Example Introduction/Thesis to a Student Paper:
It never ceases to amaze me that we pay so little attention to the greatest bulk of our intelligence—that is, the quality of thinking that helps us adapt, deal with stress, love, and live lives of fulfillment. Aristotle argued that educating the mind and not the heart is no education at all. For decades, educators have focused on cognitive skills because they are testable and, therefore, metrics can be applied to them. This kind of education, testing, and then metrically interpreting results has governed American education for decades. And the results have been losses of creativity, imagination, courtesy, civic interest, and the ability to invent businesses that serve people and advance us as a society. Although measurable skills are important, they are not exclusively important, and in fact lose value when separated from an education in the heart, the spirit, and the abstract qualities that make students fully human and excellent participants in a healthy society.
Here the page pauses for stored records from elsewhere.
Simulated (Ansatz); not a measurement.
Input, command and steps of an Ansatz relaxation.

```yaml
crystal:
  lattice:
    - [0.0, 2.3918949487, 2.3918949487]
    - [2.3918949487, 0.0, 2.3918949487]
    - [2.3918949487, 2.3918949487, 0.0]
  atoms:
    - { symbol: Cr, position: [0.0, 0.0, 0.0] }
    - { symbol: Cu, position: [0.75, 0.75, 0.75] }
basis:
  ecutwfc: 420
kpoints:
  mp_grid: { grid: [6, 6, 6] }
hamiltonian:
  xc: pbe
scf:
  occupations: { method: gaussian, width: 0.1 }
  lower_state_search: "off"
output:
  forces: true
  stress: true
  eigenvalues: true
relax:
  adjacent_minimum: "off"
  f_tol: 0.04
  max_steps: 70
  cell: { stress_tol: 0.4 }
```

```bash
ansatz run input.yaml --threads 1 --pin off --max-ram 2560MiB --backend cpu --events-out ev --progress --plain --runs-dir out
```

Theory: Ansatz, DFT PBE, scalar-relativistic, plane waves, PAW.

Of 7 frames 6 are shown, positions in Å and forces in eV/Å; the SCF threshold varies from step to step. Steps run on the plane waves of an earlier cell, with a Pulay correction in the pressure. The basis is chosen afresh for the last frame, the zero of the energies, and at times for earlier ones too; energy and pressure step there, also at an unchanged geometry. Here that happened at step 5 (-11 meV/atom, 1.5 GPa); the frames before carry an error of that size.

Example Publication Detail Capture:
Mezirow, J. (2003). Transformative learning as discourse. Journal of Transformative Education, 1(1), 58-63.
In this article, Mezirow (2003) makes a distinction between “instrumental” and “communicative” learning. “Instrumental learning” refers to those processes which measure and gage learning, such as tests, grades, comments, quizzes, attendance records and the like. “Communicative learning,” on the other hand, refers to understanding created over time between individuals in what Mezirow calls “critical-dialectical-discourse,” (p. 59) which is a fancy way of saying, important conversation between 2 or more speakers. Another key idea Mezirow discusses is “transformative learning,” (p. 61) which changes the mind, the heart, the values and beliefs of people so that they may act better in the world. Mezirow argues that “hungry, desperate, homeless, sick, destitute, and intimidated people obviously cannot participate fully and freely in discourse” (p. 59). On the one hand, he is right: there are some people who cannot fully engage because their crisis is so long and deep, they are prevented. But, I don’t think Mezirow should make the blanket assumption that everyone in unfortunate circumstances is incapable of entering the discourse meaningfully. One thing is certain: if we gave as much attention to the non-instrumental forms of intelligence–like goodness, compassion, forgiveness, wonder, self-motivation, creativity, humor, love, and other non-measured forms of intelligence in our school curriculums, we’d see better people, actors in the world, and interested investigators than we currently have graduating high school
Draft Paper – Week 6 (75 points)
A “draft” does not imply sloppy, half-baked work–not at all. A draft is the most complete and impeccable presentation you can execute at this point in time. Drafts should be 4-5 pages, use at least 3 of your 5 academic resources, and be impeccably cited and formatted. End references are required, and APA (except for the cover page–not required) should be followed.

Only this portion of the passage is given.